The information processing approach is often contrasted with the distributed cognition approach. Its advantage is that it finds general mechanisms that are valid across many different contexts and situations. Its disadvantage is that it can have difficulty explaining the rich interactions between people and their environment.

In considering users as information processors, interfaces should take into account people's computational limitations on short term memory, learning and vision as well as the algorithms and representations that they use to process information and pursue goals.

(Adam)

Models of perception

The Ecological Approach to Perception

Gibsonianism, named after James J. Gibson and more commonly referred to as ecological psychology, is an epistemological direct realist theory of perception and action. It is often contrasted to information processing and cognitivist approaches which generally assume that perception is a constructive process operating on impoverished sense-data inputs (e.g. photoreceptor activity) to generate representations of the the world with added structure and meaning (e.g. a mental or neural "picture" of a chair), ecological psychology treats perception as direct, non-inferential, unmediated (by retinal images or mental representations) epistemic contact with behaviorally-relevant features of the environment (Warren, 2005). The possibilities for action that the environment offers a given animal are taken to be specified by the co-perception of self (e.g. proprioception) and information available in structured energy distributions (e.g. the optic array of light arriving at the eyes), and these possibilities for action constitute the affordances of the environment with respect that animal (Gibson, 1986).
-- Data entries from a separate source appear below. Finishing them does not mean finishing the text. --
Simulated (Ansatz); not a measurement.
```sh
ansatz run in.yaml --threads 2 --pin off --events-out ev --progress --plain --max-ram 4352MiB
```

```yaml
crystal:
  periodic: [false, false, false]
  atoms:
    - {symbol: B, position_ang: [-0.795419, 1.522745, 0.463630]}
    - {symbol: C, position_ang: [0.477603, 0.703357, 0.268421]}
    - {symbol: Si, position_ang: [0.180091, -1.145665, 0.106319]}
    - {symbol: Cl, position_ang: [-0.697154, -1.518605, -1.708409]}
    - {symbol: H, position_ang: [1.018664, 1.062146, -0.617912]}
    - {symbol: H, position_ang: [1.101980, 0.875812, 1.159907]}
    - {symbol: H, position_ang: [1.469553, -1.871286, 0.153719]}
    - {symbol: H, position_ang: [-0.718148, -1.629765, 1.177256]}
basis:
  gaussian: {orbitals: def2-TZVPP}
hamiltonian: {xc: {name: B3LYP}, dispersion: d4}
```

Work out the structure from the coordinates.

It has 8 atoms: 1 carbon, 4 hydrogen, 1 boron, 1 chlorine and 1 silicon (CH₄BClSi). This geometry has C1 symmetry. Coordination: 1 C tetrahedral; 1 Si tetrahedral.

The notion of affordances has proven to be a very useful concept in HCI, however, some of its original meaning has been lost in translation. For example, it is worth noting that the Gibson's definition of affordances emphasizes possibilities for action and not their relative likelihoods. For example, for most humans, laptop computer screens afford puncturing with Swiss Army knives, however, it is unlikely that a user will attempt to retrieve an electronic coupon by carving it out of their monitor. This example illustrates that interfaces often afford a class of actions that are undesirable from the perspective of both the designer and the user. Following Norman (1999), discovery of some affordances (e.g. that clicking the send button affords sending an email) may require that the user understand certain conventions (e.g. that moving the mouse pointer to an on-screen button and clicking the mouse will depress that on-screen button). Therefore, the role of the interface designer should be to make task-relevant affordances either apparent or else discoverable through exploration of the interface, or else employ some means of adaptively aiding the user in discovering the task-relevant affordances that the interface offers.

Design guidelines

A multitude of rule sets exist for the design of not only interface, but architecture, city planning, and software development. They can range in scale from one primary rule to as many Christopher Alexander's 253 rules for urban environments,[1] which he introduced with the concept design patterns in the 1970s. Study has likewise been conducted on the use of these rules:[2] guidelines are often only partially understood, indistinct to the developer, and "fraught" with potential usability problems given a real-world situation.

Application to AUE

And yet, the vast majority of guideline sets, including the most popular rulesets, have been arrived at heuristically. The most successful, such as Raskin's and Schneiderman's, have been forged from years of observation instead of empirical study and experimentation. The problem is similar to the problem of circular logic faced by automated usability evaluations: an automated system is limited in the suggestions it can offer to a set of preprogrammed guidelines which have often not been subjected to rigorous experimentation.[3] In the vast majority of existing studies, emphasis has traditionally been placed on either the development of guidelines or the application of existing guidelines to automated evaluation. A mutually-reinforcing development of both simultaneously has not been attempted.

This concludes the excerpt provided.